Did that happen to be on the campus of Southwest Baptist University? I did my undergrad work there. I loved some parts of my experience there and disliked others (mainly the Campus Ministries Cliques). Michael of TN
yep. that's where this shit went down. i had never been more humiliated in my life.
I see the word Ozark and I hear banjo music...(for the uninitiated-the movie "Deliverance." 'Nuff said.
elle,
thanks for stopping by. i'm glad that you went catholic. i was a parochial schoolboy and it has stood me in good stead.
are any of those cardinals stocking caps up for sale? if so, let me know. i'd definitely be interested.
holy shit jg! i love your bed time stories.
i bet your youth pastor is really proud of you now... blogging about JC and all... and shit...
that was meant to be mocking of the YPs (hey, back off i can do it cause i WAS one, but then i grew up)
but it sounds mocking towards you and all of us that blog... about God... and do so using profanity...
oh well... mocking you is good too
oh, and not to be left out of the Catholic conversation...

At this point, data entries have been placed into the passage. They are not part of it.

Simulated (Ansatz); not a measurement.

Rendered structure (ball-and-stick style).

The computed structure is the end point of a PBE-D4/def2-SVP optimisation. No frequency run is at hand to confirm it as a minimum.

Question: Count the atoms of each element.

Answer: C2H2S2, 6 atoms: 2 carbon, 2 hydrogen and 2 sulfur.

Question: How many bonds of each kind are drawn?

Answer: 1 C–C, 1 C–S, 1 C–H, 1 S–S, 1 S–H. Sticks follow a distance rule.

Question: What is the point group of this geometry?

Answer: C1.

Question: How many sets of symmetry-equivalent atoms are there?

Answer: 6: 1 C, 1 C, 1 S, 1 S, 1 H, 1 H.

i have never been to a Catholic school, except to pick up a friends kids... the teachers were hot (the non-nun-ones). But i have been told i would make a good monk cause i look good in a robe and am fat and one day i will be bald... does that count?
it is my opinion and experience that traveling anywhere beyond 30 miles or so from the border of Missouri toward the interior of the state is akin to visiting hell...if you see Don Deckinger, tell him hi from me.
fletch: mocking me is what this blog is all about. life might as well be a comedy.
muffin: don is dead. i was real sorry about that.